15 April 2008

"Body Acceptance Week" Misses the Point

It's "Body Acceptance Week" at UC, reports the student newspaper.

The paper quotes one Susan Carlson, who is the director of field education and field service associate professor in the School of Social Work. I have never heard of that before, but her words make as little sense as her job title:

"For women, power can come from being thin; socially, we have a connotation of fatness being lazy or weak."

I'm not sure "power" is the right word here. I think it's quite the opposite, in fact: isn't it more about the desire to fit in with the cultural stereotypes of physical appearance? The compulsion to conform is hardly "powerful."

"A lot of it has to do with [women's] relationships with their moms: how they gained power and their effectiveness, whether they played a subservient role," Carlson said. "It also extends to the way young women compete with each other."

"Physically, women can feel that by restricting eating, they're doing the right thing - exercising self-control," Carlson said.

I'm not sure about the mom-daughter power thing (is anyone else wondering whether Ms. Carlson has her own issues there?). As far as the "self-control," once again I think it's the opposite: isn't the extensive influence of an individual's behavior by external societal factors the opposite of self-control?

Fortunately, the article follows Carlson's psychobabble with more sensible information from an actual health professional:

Brehm said it's definitely possible to be overweight and still be healthy.

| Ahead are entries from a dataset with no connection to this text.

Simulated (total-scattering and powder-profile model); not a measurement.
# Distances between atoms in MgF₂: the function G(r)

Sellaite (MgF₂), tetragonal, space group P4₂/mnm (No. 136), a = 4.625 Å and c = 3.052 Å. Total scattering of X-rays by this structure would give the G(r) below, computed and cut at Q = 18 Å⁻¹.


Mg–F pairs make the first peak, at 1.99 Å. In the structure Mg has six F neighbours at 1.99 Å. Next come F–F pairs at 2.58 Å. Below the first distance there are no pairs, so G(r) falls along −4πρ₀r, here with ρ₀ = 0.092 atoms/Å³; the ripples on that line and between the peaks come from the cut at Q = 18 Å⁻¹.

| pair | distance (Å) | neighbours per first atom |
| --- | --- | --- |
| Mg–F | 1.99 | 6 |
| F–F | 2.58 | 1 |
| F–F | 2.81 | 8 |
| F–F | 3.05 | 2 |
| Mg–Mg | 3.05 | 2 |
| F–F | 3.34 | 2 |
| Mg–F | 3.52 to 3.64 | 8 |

"You can be very physically fit and still be overweight or obese," Brehm said. "You can be a 'normal' weight and not be healthy."

And that's the key thing: it's not about size and weight, it's about diet and health.

Rather than use the opportunity to educate students that they can control their health, "Body Acceptance Week" will send the message that they are not in control, they are victims of external forces, and that they need psychological validation more than physical health.